The Karankawa were a hunter-gatherer people of the Gulf Coast of Texas, consisting of five groups known as the Cocos, Cujanes, Carancaguases, Coapites and Copanes. The Karankawa people no longer exist, and most of the available information about their religion is fragmentary and unreliable. However, a few details of their religion have been preserved.
Barriers to Understanding
The Karankawa and the Spanish settlers of Texas were frequently in conflict, but the Karankawa began spending time at the Spanish missions and converting to Catholicism once the conflict died down. No one recorded any substantial information about their traditional religion while the Karankawa still practiced it. When questioned about their traditional religion by Jean Louis Berlandier in the 1820s, the Karankawa refused to answer. Information about the Karankawa religion comes entirely from outsiders, many of them hostile to the Karankawa people.
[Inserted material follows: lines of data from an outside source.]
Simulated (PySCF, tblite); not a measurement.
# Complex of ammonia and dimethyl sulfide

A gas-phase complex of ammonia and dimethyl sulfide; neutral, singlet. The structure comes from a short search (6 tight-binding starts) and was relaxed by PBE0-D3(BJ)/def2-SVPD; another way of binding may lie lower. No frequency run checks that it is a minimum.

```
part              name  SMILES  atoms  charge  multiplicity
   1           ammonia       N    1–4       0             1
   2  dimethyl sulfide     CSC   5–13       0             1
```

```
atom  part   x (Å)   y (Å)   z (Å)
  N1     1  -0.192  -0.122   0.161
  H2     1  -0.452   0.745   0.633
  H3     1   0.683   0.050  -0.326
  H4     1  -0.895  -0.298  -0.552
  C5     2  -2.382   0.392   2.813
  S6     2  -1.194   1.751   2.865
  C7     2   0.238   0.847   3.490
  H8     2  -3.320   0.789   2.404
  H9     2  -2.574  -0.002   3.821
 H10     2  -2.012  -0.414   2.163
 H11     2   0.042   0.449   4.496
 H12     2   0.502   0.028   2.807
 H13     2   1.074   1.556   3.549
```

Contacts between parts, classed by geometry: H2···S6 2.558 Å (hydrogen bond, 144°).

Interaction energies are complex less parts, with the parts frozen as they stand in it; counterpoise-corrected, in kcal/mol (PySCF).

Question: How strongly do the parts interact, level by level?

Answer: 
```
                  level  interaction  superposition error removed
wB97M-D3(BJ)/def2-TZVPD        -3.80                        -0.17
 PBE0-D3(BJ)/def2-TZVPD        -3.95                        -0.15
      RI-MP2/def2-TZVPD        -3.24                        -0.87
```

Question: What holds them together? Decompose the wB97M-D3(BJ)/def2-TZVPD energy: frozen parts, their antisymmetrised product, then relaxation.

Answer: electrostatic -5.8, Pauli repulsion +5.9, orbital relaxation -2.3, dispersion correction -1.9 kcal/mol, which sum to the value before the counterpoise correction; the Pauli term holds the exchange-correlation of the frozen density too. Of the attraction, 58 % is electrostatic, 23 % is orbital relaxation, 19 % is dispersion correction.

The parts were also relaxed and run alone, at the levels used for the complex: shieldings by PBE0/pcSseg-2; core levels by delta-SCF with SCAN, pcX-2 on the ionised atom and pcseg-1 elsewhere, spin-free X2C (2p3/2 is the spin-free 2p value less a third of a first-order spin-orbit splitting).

Most Karankawa religious ceremonies were to ensure a successful hunt, fishing trip or raid against their enemies, and to celebrate their successes, according to "The Texas Indians" by David La Vere. The ceremonies were led by religious specialists La Vere refers to as shamans, who had the right to marry more than one woman because of their high status in the community. The rituals included dancing and the use of herbal smoke for purification and may also have involved the use of mesquite beans and hallucinogens such as peyote according to La Vere. Karankawa men drank a ritual beverage called the "black drink" at some ceremonies, which Karankawa women were not allowed to attend. Karankawa deities included Mel and Pichini, although nothing is known about the nature of these gods.
Death and Mourning
Karankawa religion put a high priority on mourning for the dead. When a Karankawa man died, his family was expected to keen for him three times a day for an entire year. For the first three months, mourners were prohibited from gathering their own food and had to be fed by others. After the year of mourning had passed, the family had to undergo a purification ceremony before resuming normal life. Ordinary people were buried after death, but shamans were cremated according to La Vere. When Spanish explorers led by Cabeza de Vaca first encountered the Karankawa, the Indians surprised them by weeping and keening for the Spaniards who had died on the expedition.
Cannibalism and the Karankawa
Contemporary Spanish and Anglo-American sources describe the Karankawa as having been cannibals, but the evidence does not offer any strong support for this accusation. If the Karankawa had practiced cannibalism, archeologists would normally expect to find broken and scraped bones in Karankawa territory, but they have not. According to Cabeza de Vaca, the Karankawa reacted with horror and revulsion when they found out he and his men had eaten the flesh of their dead comrades to survive.